This article is part of a series, if you have not read the previous article please check it out first: Draft Beer 101.
Draft beer is beer that comes in bulk, usually in a keg. Unlike a bottle, where you can open the package, drink the beer inside, and recycle the container, draft is about being able to pour many glasses from the same keg over a period time, without changing the beer inside. If you buy a bottle or can of beer, open it, and drink half of it, then walk away, you’re probably not surprised to come back to find out your beer is flat and probably doesn’t taste the way it did. The goal of draft beer is to have the last pour from the keg be the same as the first, and for both to taste how the brewer intended.
Draft systems are basically three pieces. You have a source of pressurized gas, along with a regulator that allows you to control how much pressure you apply to the beer. You have the keg itself, and you have the “beer line”, tubes that carry the beer from the keg to the faucet where it’s poured.
When you open that bottle from the first paragraph and pour out half, you’re doing two things to the beer. First, you’re depressurizing the container that it was in. Second, you’re exposing it to oxygen. In draft, we’re not going to do either of those things. We’re going to set the pressure regulator to provide as much pressure to the keg as is already in there from the beer itself– remember that’s how beer stays carbonated– and by using the faucet we’re never going to allow air to flow back into the keg. If we do it right, the result is beer that tastes great with the right amount of carbonation.
This is where we start getting into the reason for these articles and the most important thing about keg conditioned draft beer. We know that different beers contain different amounts of Co2 in solution. We also know that in order to keep our beer from depressurizing we need to provide as much pressure as already exists from the beer itself. The trick is that if we don’t find the right pressure to apply to the beer, we can change it completely!!! If the beer has more pressure than the pressure applied, it’ll pour foamy and eventually lose its carbonation. If the beer has less pressure than the pressure applied, that gas will start to enter the beer, changing the flavor and texture!
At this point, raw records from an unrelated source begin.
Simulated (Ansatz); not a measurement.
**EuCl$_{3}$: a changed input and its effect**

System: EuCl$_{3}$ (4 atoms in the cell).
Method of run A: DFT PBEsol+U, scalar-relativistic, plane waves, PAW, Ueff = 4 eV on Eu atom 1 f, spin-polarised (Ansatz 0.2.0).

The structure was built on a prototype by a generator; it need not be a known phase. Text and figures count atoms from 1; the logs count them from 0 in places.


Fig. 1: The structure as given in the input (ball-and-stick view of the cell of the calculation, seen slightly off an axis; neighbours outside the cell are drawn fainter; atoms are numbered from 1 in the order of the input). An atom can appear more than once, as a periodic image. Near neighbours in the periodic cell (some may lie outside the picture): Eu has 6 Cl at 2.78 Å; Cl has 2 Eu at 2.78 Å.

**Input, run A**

There is an additional confounding factor, the same gas that keeps the carbonation balanced within the beer also propels the beer out the tap. It’s a pretty elegant system, as the pressure you put on the beer keeps the carbonation in while pushing it from the keg to wherever the faucet is. This means that the pressure we set on the beer not only affects how it tastes, but also how fast it pours.
Since most of the beer served in bars has a very similar level of pressure, many bar owners don’t concern themselves with the co2 levels of their beers. A professional will set up the system to pour those average beers at the right speed at the right carbonation, and there’s no more need for concern. That is, unless you want to be able to pour beers that don’t fit into that category and want to pour them correctly!